The Theology of Ferguson. Making Sense of the Senseless.

The Theology of Ferguson. Making Sense of the Senseless. September 12, 2014

In Ferguson, we see a warped curtain of supposed wholeness pulled back, torn in two to reveal a broken community. We see open wounds and revelations of ugly fractures that happened long ago. Fractures that are still happening.

In Ferguson, women and men allow the Holy Spirit to drive them into the streets night after night, withstanding rubber bullets and snarling dogs and tear gas. They appear to us now as ragged and exhausted as a man hanging on a cross.

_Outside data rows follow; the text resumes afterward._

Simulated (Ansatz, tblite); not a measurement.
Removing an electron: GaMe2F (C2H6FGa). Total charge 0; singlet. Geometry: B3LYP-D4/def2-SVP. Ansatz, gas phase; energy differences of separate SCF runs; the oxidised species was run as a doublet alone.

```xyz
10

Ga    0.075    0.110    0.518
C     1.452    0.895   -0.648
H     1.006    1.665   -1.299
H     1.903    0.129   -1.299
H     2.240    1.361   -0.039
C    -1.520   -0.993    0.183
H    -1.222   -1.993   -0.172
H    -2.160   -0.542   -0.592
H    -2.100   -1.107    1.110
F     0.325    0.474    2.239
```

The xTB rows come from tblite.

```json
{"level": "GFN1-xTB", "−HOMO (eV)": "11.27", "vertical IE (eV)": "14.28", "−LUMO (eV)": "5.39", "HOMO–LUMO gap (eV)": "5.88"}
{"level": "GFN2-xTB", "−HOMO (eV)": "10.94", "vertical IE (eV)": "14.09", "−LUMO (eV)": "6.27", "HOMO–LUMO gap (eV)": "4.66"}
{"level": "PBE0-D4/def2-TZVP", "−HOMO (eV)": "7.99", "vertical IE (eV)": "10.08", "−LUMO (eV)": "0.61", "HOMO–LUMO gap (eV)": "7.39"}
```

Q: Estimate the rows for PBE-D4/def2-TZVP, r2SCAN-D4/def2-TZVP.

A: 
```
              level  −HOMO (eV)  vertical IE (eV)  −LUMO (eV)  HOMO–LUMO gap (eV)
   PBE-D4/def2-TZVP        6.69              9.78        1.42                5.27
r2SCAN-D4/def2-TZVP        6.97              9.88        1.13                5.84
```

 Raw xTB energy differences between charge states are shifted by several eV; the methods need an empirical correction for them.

How do we make sense of the senseless?

How do we talk about something we should never have to talk about?

In the death of Mike Brown, and in the protests of Ferguson, MO, much has been brought to light.

Death.

Brutality.

Militarization of police.

Racism.

White privilege.

Bigotry.

The de-humanization of an entire community.

Ferguson is America at its worst.
I lift up my eyes to the mountains —
where does my help come from?

Our pain is an impossible project, one that raises questions we cannot solve on our own. Why would a good God permit evil to exist in the world? What, if anything, can we make of these events ? Some kind of an answer only begins to take shape in community, among others who are suffering. Our answers will not emerge from the desks of detached academics, but from the streets, among weeping mothers and grieving sons.

As emptied of hope as things appear, Ferguson is also us at our best.